Some readers may wonder where we are in the collapse of the real estate bubble. We have been wondering, too. We also would like to delve a bit more deeply into the sources of the collapse problem.
Certainly unemployment is contributing mightily to it. Also the unsustainably high prices that homes were reaching in most parts of the U.S. But why? We’ve heard many explanations and believe most of them: greedy bankers is our favorite. Like “bankers” were a single entity.
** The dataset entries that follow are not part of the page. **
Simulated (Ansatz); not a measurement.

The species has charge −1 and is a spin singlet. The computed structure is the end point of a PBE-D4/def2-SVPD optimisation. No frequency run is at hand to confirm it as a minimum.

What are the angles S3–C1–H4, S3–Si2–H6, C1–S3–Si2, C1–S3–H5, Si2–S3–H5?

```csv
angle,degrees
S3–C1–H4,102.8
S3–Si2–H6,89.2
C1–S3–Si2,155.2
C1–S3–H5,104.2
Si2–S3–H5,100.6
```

In reality the financial market is divided into many segments: small community banks, big regional banks, humongous international banks, credit unions and savings and loans (yes, there are some still left). We’re not sure where mortgage brokers fit into this mix, but we are sure they have been a big part of the problem.
Here’s why: in a story in the Houston Chronicle today, we see the unholy connection between HUD, US Dept of Housing and Urban Development, contributed mightily to today’s still-dormant real estate market.
“…decade-long fraudulent lending practices cost the government hundreds of millions of dollars and forced thousands of American homeowners to lose their homes,” for one thing.
Federal prosecutors said”…Houston-based Allied Home Mortgage Corp. and [executives] Jim Hodge and Jeanne Stell, …originate[d] mortgage loans insured by the U.S. Department of Housing and Urban Development, or HUD. … [N]early 32 percent of the 112,324 home loans originated by Allied between Jan. 1, 2001, and the end of 2010 have defaulted, resulting in more than $834 million in insurance claims paid by HUD.
“The lawsuit said the default rate climbed to “a staggering 55 percent” in 2006 and 2007, at the height of the housing boom, when the government paid $170 million to settle Allied’s failed loans. It said an additional 2,509 loans are now in default and HUD could face $363 million more in claims.”
The remainder of the article details many of the methods by which the company defrauded mortgage holders and the government. To read just the prosecutors’ lawsuit, you’d think it was all the mortgage brokers’ fault, but we know HUD officials had to look the other way while the fraud was going on. What’s that called?
As we have said many times, linking government to the private sector is a recipe for financial disaster. Well, we didn’t say it exactly like that, but you get the picture.